Finally, the night is here. She is sleeping safely in her bed and we can finally exhale and put the happy faces away , the happy faces we are learning to put on when she is around. This is what we have become- two bad actors in some freaky movie about someone else not us. It certainly cannot be us for the rest of our lives.
I keep telling myself all the right words , like- what happened to her should not define her or us; we did a right thing to report him; we are not guilty- he did it not us. But why in the world all these right words are not helping? They are just words for now, may be at some point they will make sense, but i repeat them over and over again .
Today we've learned that her offender was released under the bond to his mother's custody until the trial, second hearing is scheduled for the mid. December. I don't know what and how to feel about that. I don't feel anything but rage and hatred toward him. He is certainly not a boy that I used to take to Trick-a-treat , or watch playing with my son, or when they all learned how to swim and paddled helplessly in the pool. He is not the boy that we all used to worry about because of the family situation. He is a monster, who I didn't recognize when i hugged him welcoming back into our life. He is a sick pervert who looked at my little girl and saw an easy target not his little cousin. And now he is out there in the safety of his no less pervasive mother thinking he might get away again. He is out and we are still in hell.

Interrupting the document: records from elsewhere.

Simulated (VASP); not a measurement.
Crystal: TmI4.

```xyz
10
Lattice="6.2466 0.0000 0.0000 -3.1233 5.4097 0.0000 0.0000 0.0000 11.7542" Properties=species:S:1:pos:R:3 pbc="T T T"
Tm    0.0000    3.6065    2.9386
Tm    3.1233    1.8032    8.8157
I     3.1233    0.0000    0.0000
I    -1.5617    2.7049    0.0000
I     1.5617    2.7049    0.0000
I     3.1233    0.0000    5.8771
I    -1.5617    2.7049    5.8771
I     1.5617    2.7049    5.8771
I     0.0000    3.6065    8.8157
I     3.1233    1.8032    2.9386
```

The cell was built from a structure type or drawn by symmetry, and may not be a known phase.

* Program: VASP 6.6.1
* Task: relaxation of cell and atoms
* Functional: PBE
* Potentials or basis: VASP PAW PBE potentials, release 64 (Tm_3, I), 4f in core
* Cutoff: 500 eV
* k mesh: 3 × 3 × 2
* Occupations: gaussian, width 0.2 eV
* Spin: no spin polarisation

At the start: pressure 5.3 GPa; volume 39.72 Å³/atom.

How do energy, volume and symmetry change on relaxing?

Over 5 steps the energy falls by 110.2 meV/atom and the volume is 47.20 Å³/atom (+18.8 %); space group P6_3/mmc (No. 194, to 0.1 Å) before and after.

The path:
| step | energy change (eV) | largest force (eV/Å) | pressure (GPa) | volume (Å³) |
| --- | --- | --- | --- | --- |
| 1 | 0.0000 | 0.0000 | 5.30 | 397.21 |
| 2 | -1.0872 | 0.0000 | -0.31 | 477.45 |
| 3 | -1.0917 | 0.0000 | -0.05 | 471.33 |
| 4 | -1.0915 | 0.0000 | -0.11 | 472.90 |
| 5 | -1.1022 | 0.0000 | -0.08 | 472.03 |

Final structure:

My husband told me that most likely they let him out because of the overpopulation of the facilities, that there are more dangerous youngsters there , who are killers. What's the difference? He killed us too. Not physically, but he did, because the people we were that day in the morning are gone forever. We will eventually learn how to function ,smile and mean it, but we will never be the same, for the rest of our lives we will remember what he had done, for the rest of our lives we will have the memories of us siting there and questioning her and getting sick and the memories of the detective questioning her and the memory of the agony and desperation. For the rest of our lives we will have the fear for her, not just a fear what might happen , but not necessarily should - the real fear of what had already happened and how and when it will fire back at us and we will watch her development wondering if it will affect her, does she remember or not.
He keeps telling me, if I change i will give my enemy a power over me. What he doesn't understand that it's too late. I am building a new me, because the other one is just gone. Last night and today I desperately tried to find me by trying to get back to the familiar routine. After everyone went to sleep I fixed me a cup of hot tea and made myself to sit down and open my favorite blogs and FB. I couldn't understand what were my friends writing there, what was that about their jokes that i couldn't get it anymore. I decided to try again in the morning and it was the same. I saw a little post by one of my good friend complaining about her little daughter not sleeping through the night , i wanted to scream at her - Be happy she is safe with you, be happy that sleep deprivation is the only thing you are upset about.
I would take and embrace every single sleepless night for what i have now. I wanted to scream at all of them. But it's not their fault, it's me who doesn't fit in their world anymore . That world used to be mine, now i have a new one to live in. Ny world is scary and dark and full of pain. So I did the only logical thing i could think about- I deleted myself from every single online community. The strangest thing was that I felt a need to write a little notes to some of my virtual friends with some explanation, but i couldn't bring myself to say good bye to my friends who i know personally. I just dropped dead out of their lives. May be I subconsciously didn't shut the door hoping to use it to come back one day.